New show of Ng Eng Teng’s work at NUS Museum

Exhibition of late Singapore artist's works focuses on recurring elements, headlined by his series of geometric sculptures titled 1+1=1

Artist Ng Eng Teng's works (above from left) 1 + 1 = 1 (I), 1990; Self Portrait, undated; and Split V (1977).
Artist Ng Eng Teng's works (above from left) 1 + 1 = 1 (I), 1990; Self Portrait, undated; and Split V (1977).ST PHOTO: AZMI ATHNI
Ng Eng Teng's The Last Masterpiece (above), a collage of plastic tubes, cotton balls and a syringe, was completed posthumously by his family members based on his instructions.
Ng Eng Teng's The Last Masterpiece (above), a collage of plastic tubes, cotton balls and a syringe, was completed posthumously by his family members based on his instructions.ST PHOTO: AZMI ATHNI
Ng Eng Teng.
Mr Kenneth Tay.

A new exhibition on the work of prominent Singapore artist Ng Eng Teng has broken out of the usual mould because of the curator's idiosyncrasy.

Mr Kenneth Tay, who oversees the Ng Eng Teng Collection and Gallery at the National University of Singapore Museum, where the new show is held, used to be bothered by Ng's name.

Something about it nettled him, but he could not put his finger on what exactly until one day, when he noticed patterns in the name.

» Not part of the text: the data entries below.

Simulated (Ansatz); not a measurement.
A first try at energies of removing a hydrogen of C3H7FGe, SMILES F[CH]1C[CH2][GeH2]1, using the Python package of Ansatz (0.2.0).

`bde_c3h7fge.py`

Each word in the name ends with the preceding word and the letters "ng" are repeated at the end of every word in the name.

This curious repetition led him down a rabbit hole, seeking recurring elements in Ng's body of work and eventually arriving at the series of geometric sculptures titled 1+1=1.

The series was developed by the artist between 1990 and 1996 and it headlines the show, which is titled, Ng Eng Teng: 1+1=1.

  • VIEW IT / NG ENG TENG: 1+1=1

  • WHERE: Ng Eng Teng Gallery, National University of Singapore Museum, 50 Kent Ridge Crescent

    WHEN: 10am to 7.30pm (Tuesday to Friday), 10am to 6pm (weekend), closed on Monday


Mr Tay, 28, says: "We know, mathematically, that 1+1=1 doesn't make sense, but the works in the series, often a squarish frame with a line running across it diagonally, suggest two parts coming together to form one."

This idea of being one and the relationship between parts and a whole became a way for him to reconsider the practice of the seminal artist, a painter and potter by training, but widely known for his sculptures of the human body in abstract form, which convey humanist themes.

Mr Ahmad Mashadi, 50, head of the museum, says the permanent exhibition is part of continued efforts by its curators to build on existing scholarship on Ng.

He says: "This means engaging with the critical and necessary work done by art historians such as T. K. Sabapathy and Constance Sheares, but also to prospect for newer avenues of thought on Ng Eng Teng's long practice in painting, sculpture and ceramic- making."

Ng, a Cultural Medallion recipient who died in 2001 at age 67, was a prolific artist and had in his life donated more than 1,000 sketches, paintings, maquettes, sculpture and pottery to the university.

This exhibition features more than 20 pieces of sculptures and paintings from different series of works, including Still Life With Dolls (1958), one of the earliest pieces by Ng in the museum's collection.

The oil-on-board painting is made up of recurring motifs. It shows a painting - a bamboo plant rendered in the style of Chinese ink painting - within the painting, as well as a pair of dolls and a mini version of them.

For Mr Tay, this curious doubling suggests Ng was thinking about the notion of oneness and how it relates to the split between art and life.

Such wit and play is similarly seen in the ciment fondu mural Tropical Rhapsody (1972). Measuring 1.22m by 2.75m, it used to hang in the Garden Hotel in Balmoral Road before the building was demolished in 2010.

The mural, which was donated to the museum, shows human figures whose lower bodies end in overlapping rounded forms covered with the motifs of flowers, butterflies and fish. This ambiguous merging of bodies and man with nature could be read as a comment on the relationship between man, as well as between man and nature, says Mr Tay.

With The Last Masterpiece, a collage of plastic tubes, cotton balls - some stained with blood - and a syringe, the notion of the human body as a self-contained entity appears to be challenged when the work is seen in the light of the artist's kidney problem and dialysis treatment.

Mr Tay says: "He shows the body as being porous, leaking blood, which turns to iron outside of the body, on the cotton balls.

"My speculation is that the work reflects the irony he saw in his situation then, being supported by dialysis and having his blood pass through a machine."

The piece is Ng's final work of art, completed posthumously by family members based on instructions he left them.

"People remember him more popularly for works such as Mother And Child," says Mr Tay, referring to the iconic sculpture in Orchard Road. "And his art is often studied in relation to the notion of the body, so this show opens up room for further conversation and research, in a more speculative mode, into the questions of oneness, identity and relationships."